I'd taught the class for weeks, and by this point the kids are in open revolt. It's the end of the day, they don't want to be there, and as a new teacher I'm fresh meat. I'm about to to lose my temper.

"Than let's see how a general ed student reads." I declared grandly.

Outside the bungalow I spotted a teenager wearing a black Metallica T-shirt slouching across the quad. "Hey kid!" I called out. "C'mere, I need you for something."

As the teenager approached, braces glinting in the afternoon sun, my class of special ed students began to freak out, terrified at the thought of being embarrassed in front of a student from general ed. In a school of 5000 students, there is anonymity, but there isn't a special ed student alive who isn't terrified of being "outed"; of being thought of as dumb.

My students covered their heads, raised up their hoods, retreating to the back of the room - one ran and hid in the closet. When Metallica gets to my room I handed him one of the phonetics books.

"Read this."

Metallica stared at the book, confused. A second later he made an attempt to read it.

"The....man....walk..ed...out...to...."

The class cracked up, backs straightening, terror evaporating, fear gone in an instant. My student in the closet leapt outward, bounding up to the front of the room.

"You see, Mister!" she laughs. "You see! We do read as good as all the other kids."

I shouldn't have been surprised.
Kids don't read.

By my second year I realized part of the problem was lack of reading material, what was available was either too easy or too difficult. Precious little was in the comprehension "sweet spot", easy enough to be decoded, but interesting enough to be challenging. I scoured book rooms and searched book stores in a never ending quest for stories that would spark interest.

There wasn't much. The district claims they have identified 4,700 books that are high interest, low readability material, but that is a gross exaggeration.

I put the number at less than ten. House on Mango Street, Holes, The Outsiders, A Child Called It - how many times can I teach the same novel? Animal Farm? Too abstract. To Kill a Mockingbird? Too different, the deep South might as well be science fiction and take place on Mars. For the majority of the students, even vampire goth drivel like Twilight is a challenge.
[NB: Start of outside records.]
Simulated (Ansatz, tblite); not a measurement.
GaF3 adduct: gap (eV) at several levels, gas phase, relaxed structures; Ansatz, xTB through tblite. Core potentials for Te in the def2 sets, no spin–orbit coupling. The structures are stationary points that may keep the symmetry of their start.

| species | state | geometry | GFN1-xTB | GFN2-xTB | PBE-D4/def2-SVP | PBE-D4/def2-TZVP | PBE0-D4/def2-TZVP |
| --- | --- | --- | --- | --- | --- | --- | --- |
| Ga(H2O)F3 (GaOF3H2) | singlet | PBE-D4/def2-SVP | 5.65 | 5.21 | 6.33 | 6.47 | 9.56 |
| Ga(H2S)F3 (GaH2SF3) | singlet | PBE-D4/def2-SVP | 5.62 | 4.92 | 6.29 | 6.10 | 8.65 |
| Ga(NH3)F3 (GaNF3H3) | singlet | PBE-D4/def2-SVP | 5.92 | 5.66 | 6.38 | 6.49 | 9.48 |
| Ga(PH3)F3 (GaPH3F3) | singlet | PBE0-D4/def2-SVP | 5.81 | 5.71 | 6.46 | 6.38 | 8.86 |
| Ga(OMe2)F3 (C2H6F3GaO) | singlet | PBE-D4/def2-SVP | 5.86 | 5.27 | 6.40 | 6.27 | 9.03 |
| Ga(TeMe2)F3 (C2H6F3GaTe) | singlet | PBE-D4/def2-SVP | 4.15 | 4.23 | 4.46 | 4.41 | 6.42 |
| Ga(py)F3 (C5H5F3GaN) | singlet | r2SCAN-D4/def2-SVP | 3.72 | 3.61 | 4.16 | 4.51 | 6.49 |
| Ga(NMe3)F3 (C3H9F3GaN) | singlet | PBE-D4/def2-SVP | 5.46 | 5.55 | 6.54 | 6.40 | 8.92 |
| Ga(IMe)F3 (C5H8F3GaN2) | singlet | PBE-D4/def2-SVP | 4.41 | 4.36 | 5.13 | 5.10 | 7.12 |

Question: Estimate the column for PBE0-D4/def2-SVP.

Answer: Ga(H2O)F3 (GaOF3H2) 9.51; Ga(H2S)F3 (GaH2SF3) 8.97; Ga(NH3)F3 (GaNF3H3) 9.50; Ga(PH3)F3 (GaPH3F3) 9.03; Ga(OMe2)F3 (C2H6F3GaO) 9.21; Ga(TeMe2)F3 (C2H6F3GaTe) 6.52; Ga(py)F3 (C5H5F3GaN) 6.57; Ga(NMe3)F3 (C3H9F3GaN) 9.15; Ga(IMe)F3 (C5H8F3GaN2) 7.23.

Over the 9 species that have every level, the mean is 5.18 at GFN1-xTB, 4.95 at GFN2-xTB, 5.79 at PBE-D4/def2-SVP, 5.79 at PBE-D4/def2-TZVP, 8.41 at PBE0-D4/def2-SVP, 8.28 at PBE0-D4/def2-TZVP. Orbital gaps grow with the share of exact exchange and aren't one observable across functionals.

After a few years, it occurred to me that perhaps I should begin writing my own stories. After all, who knows their audience better?

Once upon a time, before I was a teacher, I was a writer.

I decided to write a survival story about a student who is afraid to come to school because he doesn't want to get "jumped" by a rival gang. Each chapter was kept to a few pages, written in 14 font with shorter margins and wide spaces to make it easier for struggling readers. Unlike most novels, I was writing in a setting that "mirrored" the students world, an inner city high school, a story that kids could immediately pick up, access, and understand.

They devoured the first chapter. What happens next, Mister! What happens next! I wrote a second chapter from the point of view of a girl who secretly has a crush on the kid hiding from the gang, then a third chapter from a "stoners" perspective. By the time I get to the goth girl in chapter 7, I was starting to realize I had a book.

And so Crossed Out: A City Tales Novel, was born.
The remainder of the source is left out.